This method is full of pitfalls and not a desired solution, simply as I called it before  "a wifi watchdog" routine.

The key is determining when to throw in the towel and reboot based on no data activity. Coming up with the correct metrics to determine this is not 100 percent accurate.

- State One - The device reports being connected but no data transfers.
Clearly the first approach was to look at the Status values and if they indicated a good SSID and Signal Strength  and then look at then Statistics to see if there was no data activity on either tx_bytes or rx_bytes for X time period, then Reboot. We have seen this numerous times. This condition denotes a clear problem and a short timeout before rebooting would be justified.

- State Two - The device reports not being associated with a AP but the AP is on and working fine.
This condition is unknown and could be the same results as though the AP is powered OFF. The  tx_bytes and rx_bytes remain at 0. Reboot periodically at a longer time out value? We have seen this condition a few times.

The timing of the reboot must be coordinated with other ongoing activities and functions on the device, which during these conditions all appear to be functioning fine. There are numerous things to check and consider before randomly rebooting the device, which adds additional complexity to our code simply to get around this issue.
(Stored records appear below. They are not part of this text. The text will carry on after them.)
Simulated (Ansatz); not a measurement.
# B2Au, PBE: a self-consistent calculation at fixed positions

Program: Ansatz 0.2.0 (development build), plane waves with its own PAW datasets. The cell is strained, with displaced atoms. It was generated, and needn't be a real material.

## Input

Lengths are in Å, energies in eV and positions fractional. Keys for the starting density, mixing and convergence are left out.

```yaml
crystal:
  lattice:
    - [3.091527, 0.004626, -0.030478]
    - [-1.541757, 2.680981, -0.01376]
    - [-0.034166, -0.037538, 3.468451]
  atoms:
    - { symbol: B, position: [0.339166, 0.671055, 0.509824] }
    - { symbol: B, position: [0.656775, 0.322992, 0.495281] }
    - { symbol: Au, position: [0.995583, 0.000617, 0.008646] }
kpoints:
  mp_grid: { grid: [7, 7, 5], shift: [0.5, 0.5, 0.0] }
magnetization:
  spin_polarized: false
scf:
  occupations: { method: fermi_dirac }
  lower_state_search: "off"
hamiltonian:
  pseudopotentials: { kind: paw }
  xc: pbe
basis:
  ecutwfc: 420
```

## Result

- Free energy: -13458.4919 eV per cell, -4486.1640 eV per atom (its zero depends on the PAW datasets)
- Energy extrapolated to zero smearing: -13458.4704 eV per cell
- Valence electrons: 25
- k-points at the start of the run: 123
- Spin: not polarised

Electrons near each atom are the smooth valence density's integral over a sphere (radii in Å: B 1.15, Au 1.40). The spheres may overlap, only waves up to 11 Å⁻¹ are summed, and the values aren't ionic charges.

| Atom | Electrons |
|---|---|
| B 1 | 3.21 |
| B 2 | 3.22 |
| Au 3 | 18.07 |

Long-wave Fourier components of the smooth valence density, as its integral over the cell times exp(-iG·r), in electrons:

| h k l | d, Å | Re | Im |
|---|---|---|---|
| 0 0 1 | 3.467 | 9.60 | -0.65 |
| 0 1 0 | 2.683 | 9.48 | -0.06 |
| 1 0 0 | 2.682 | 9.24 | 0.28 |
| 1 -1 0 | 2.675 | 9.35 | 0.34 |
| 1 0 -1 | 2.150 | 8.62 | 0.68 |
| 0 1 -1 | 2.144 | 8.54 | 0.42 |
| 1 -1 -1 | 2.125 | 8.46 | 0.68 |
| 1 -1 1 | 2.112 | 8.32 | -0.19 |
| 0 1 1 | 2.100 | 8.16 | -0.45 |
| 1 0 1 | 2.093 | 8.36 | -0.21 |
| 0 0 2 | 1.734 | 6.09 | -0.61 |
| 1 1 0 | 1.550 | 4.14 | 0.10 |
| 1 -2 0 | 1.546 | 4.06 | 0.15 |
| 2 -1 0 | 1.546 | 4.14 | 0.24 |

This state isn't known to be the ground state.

We have had other instances of the WiFi simply not wanting to join a open router in other environments, all other devices join fine. Moving the router to another location (site) and touching nothing on the router,  it joins just fine. Rather suggests that some other local wireless device data activity is somehow preventing the digi wifi from negotiating correctly or putting it in a state that is similar to the above conditions.

I am afraid the simple answer is that the WiFi driver interface still needs work and additional testing. While it may work fine in most conditions, we have recently seen about a 10% non-joining or drops connection issues with this module. The number may be higher as some customers may simply be power cycling the device on their own and not reporting it to our support staff. Our cloud metrics seem to collaborate this.

If either of you sharp guys have some thoughts on the above I would appreciate any and all.
...